Stock Markets April 24, 2026 11:43 AM

Nvidia Outshines Intel Bounce as Chip Stocks Rally on CPU Demand

Intel’s surprise strength on AI-related CPU demand lifts the semiconductor complex while Nvidia’s market value leads gains in dollar terms

By Caleb Monroe NVDA INTC AMD ARM
Nvidia Outshines Intel Bounce as Chip Stocks Rally on CPU Demand
NVDA INTC AMD ARM

Strong first-quarter results from Intel, driven by higher-than-expected demand for central processors from AI service providers, propelled a broad rally across chip stocks. Intel jumped 24% as its market capitalization climbed past $416 billion, while Nvidia advanced 5% and remained the largest mover in dollar terms with a roughly $5 trillion valuation. Investors reacted to signals that inference workloads could elevate the role of CPUs alongside GPUs in AI deployments.

Key Points

  • Intel's Q1 results showed stronger-than-expected demand for central processors from AI service providers, and the company sold chips it had previously written off - impacting semiconductor sector sentiment.
  • Intel shares surged 24% to $83, lifting its market value above $416 billion and surpassing its dot-com era peak from 2000, contributing to a broader chip rally.
  • Nvidia rose 5% and was the largest dollar-value mover with a roughly $5 trillion market capitalization; the company has expanded into CPUs with products like Grace and the recently announced Vera CPU.

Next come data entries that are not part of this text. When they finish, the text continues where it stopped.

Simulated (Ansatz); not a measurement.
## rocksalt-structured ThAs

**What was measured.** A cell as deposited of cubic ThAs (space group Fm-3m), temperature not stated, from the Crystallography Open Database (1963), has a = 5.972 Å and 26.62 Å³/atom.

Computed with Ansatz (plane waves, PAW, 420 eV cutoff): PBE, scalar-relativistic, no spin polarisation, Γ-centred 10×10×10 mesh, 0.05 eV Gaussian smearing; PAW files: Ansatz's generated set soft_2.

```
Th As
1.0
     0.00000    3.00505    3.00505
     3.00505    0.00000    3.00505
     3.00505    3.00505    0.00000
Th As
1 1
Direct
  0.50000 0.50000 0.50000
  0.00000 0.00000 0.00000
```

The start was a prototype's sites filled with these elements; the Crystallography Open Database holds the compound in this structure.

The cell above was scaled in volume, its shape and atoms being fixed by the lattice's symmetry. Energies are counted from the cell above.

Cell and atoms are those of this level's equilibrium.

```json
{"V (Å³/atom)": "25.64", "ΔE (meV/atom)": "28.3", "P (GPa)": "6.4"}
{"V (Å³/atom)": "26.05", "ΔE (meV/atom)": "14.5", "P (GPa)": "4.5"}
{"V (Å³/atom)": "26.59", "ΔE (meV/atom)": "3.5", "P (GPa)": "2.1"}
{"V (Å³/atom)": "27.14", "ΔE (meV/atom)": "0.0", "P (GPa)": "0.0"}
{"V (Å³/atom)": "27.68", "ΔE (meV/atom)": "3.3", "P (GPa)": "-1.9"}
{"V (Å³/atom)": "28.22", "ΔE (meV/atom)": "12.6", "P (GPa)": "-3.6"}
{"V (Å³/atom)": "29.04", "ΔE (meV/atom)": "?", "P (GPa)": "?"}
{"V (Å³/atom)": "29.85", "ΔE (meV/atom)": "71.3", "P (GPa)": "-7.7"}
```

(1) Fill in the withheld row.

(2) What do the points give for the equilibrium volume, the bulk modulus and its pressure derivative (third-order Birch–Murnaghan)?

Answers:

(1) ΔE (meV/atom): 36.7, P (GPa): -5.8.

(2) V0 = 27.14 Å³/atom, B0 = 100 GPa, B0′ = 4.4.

Shares of Nvidia rose 5% on Friday after a blockbuster session for the semiconductor sector spurred by Intel's quarterly report. The technology group rallied as investors digested data showing a pickup in demand for central processing units from AI service providers.

Intel's first-quarter results indicated that demand from AI cloud and service firms exceeded what the company had anticipated. The company reported sales of processors it had previously written off, a development that helped push Intel shares up 24% to $83. That move lifted Intel's market capitalization above $416 billion, clearing a level not seen since its dot-com era peak in 2000.

The strength at Intel rippled across the chip industry. Advanced Micro Devices gained 14% and Arm climbed more than 13% as market participants increased their conviction that inference - the step in which AI models generate answers to user queries - could restore central processors to a more prominent role. For years, graphics processing units have been the workhorses for training large AI models; the recent market action reflects a reassessment of CPUs' place in AI infrastructure, particularly for inference workloads.

Nvidia stood out as the largest mover in dollar terms on Friday due to its roughly $5 trillion market capitalization. The company has also been extending its product set into CPU territory, a space historically dominated by Intel and AMD. Last month Nvidia unveiled a new central processor, marking a notable expansion of its hardware portfolio.

Nvidia's prior entries into CPU designs include the 2023 Grace processor, an ARM-based chip built to operate alongside Nvidia GPUs in configurations such as Grace Hopper and Grace Blackwell Superchips. Those combinations are designed to mitigate data bottlenecks that can limit performance in AI workloads.

At the company's GTC 2026 event, Nvidia introduced the Vera CPU, which features a custom Olympus core and a Spatial Multithreading architecture. According to Nvidia, Vera is intended to deliver approximately twice the efficiency of conventional x86 CPUs for agentic AI tasks.


While the market reaction on Friday favored companies tied to both GPU and CPU strategies, the developments underline shifting investor expectations about hardware roles in AI applications. The session illustrated how stronger-than-expected enterprise demand for CPUs can influence valuations across the semiconductor ecosystem.

Risks

  • Market revaluation is tied to shifts in AI hardware demand - if demand for inference-related CPUs weakens, semiconductor valuations could reverse, affecting technology and datacenter investment decisions.
  • Investor conviction that CPUs will reclaim prominence from GPUs in certain AI workloads is not guaranteed; execution and adoption of new CPU products by data center operators remain uncertain, posing risks to chipmakers and cloud service providers.